PDA

View Full Version : Camillan armies



chairman
01-12-2008, 12:48
Hey about the Camillan Roman roster, for the light infantry there are Rorarii, Accensi and Leves, representing two categories of the period Roman census. From what I can tell this is based on Livy, mainly the link between the five census categories and the five lines of battle in the Roman army. However, according to Nick Sekunda in "Early Roman Armies" by Osprey, Livy's system may be an attempt to directly represent each class with a infantry type. Hence the baggage-handler Accensi have been included into the formation and given weapons that they did not in fact have. Also the way that EB portrays them, the Accensi are not even armed according to Livy, but are instead levy slingers. This fills a gap in the Roman combat system but neglects both the historical chronicles but also the modern analysis and critique of those chronicles. I understand the EB team have many more sources to draw from so I only want to point out where my sources show what seems like an inaccuracy.

Chairman

Atilius
01-12-2008, 18:06
...the Accensi are not even armed according to Livy, but are instead levy slingers. This fills a gap in the Roman combat system but neglects both the historical chronicles...

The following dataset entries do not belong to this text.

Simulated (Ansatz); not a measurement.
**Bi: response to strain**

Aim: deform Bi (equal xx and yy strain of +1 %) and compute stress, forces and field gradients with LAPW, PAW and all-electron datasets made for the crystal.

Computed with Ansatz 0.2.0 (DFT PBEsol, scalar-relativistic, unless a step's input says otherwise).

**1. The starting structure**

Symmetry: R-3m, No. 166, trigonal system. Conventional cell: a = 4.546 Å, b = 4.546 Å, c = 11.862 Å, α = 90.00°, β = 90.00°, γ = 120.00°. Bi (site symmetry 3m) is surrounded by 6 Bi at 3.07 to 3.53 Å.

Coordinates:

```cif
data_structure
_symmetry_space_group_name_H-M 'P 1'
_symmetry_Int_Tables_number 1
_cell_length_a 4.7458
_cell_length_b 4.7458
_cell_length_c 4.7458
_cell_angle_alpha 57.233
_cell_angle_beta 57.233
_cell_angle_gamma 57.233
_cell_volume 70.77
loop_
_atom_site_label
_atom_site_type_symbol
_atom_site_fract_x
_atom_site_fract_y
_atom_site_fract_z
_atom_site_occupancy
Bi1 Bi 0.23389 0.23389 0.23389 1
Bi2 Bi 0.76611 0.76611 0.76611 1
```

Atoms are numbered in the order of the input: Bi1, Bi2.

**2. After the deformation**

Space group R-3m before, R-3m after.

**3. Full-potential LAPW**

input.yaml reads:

Livy tells us as much about the arms and equipment of the accensi as he does about the rorarii, which is to say nothing. Do you infer from this that the rorarii are similarly unarmed?



Hence the baggage-handler Accensi ...Where in classical literature do you find mention of the accensi as baggage handlers? This is a reasonable conjecture, but there is no clear evidence for it either.

I believe accensi are mentioned by Livy exactly once. In 8.8 he writes:


...the third [vexillum was followed] by the accensi who were least to be depended upon, and were therefore placed in the rearmost line.

Lacking any direct information about them, our Accensi are modeled on the 5th census class of the Servian system, assuming a degree of military and social continuity. Livy says that these men are armed with a sling, Dionysius claims that they were armed with sling or javelin.

The Romani team has discussed removing the accensi, and we may choose to do so at some point. But it's silly to accuse us of neglecting "both the historical chronicles but also the modern analysis and critique of those chronicles" over 20 words in the historical literature, and when you can cite only an Osprey book as "modern analysis and critique".

Philippus Flavius Homovallumus
01-12-2008, 23:20
More importantly, if you don't like them you don't have to use them. Much of what is reconstructed is conjecture. This is true inside and outside EB. Many of the historical "facts" you have read are theories and almost all the "reconstructions" are actually only theoretical constructs.

History is a tricky buisness and if I had a denarius for every time I have writen "we don't really know" I'd be son rich I could retire before I finished this degree.

chairman
01-13-2008, 00:30
No where did I use the word "facts". What I said in the end also qualified my remarks because I said "I understand that the EB team have many more sources ... so I only wanted to point out where my sources seemed to show an inacurracy". So I wasn't saying I know for sure that the Accensi are wrong, I was just saying that from the little I know, their basis seems shaky. That's all I said.

cmacq
01-13-2008, 02:10
This fills a gap in the Roman combat system but neglects both the historical chronicles but also the modern analysis and critique of those chronicles.
Chairman

There may have been a better way of presenting this question?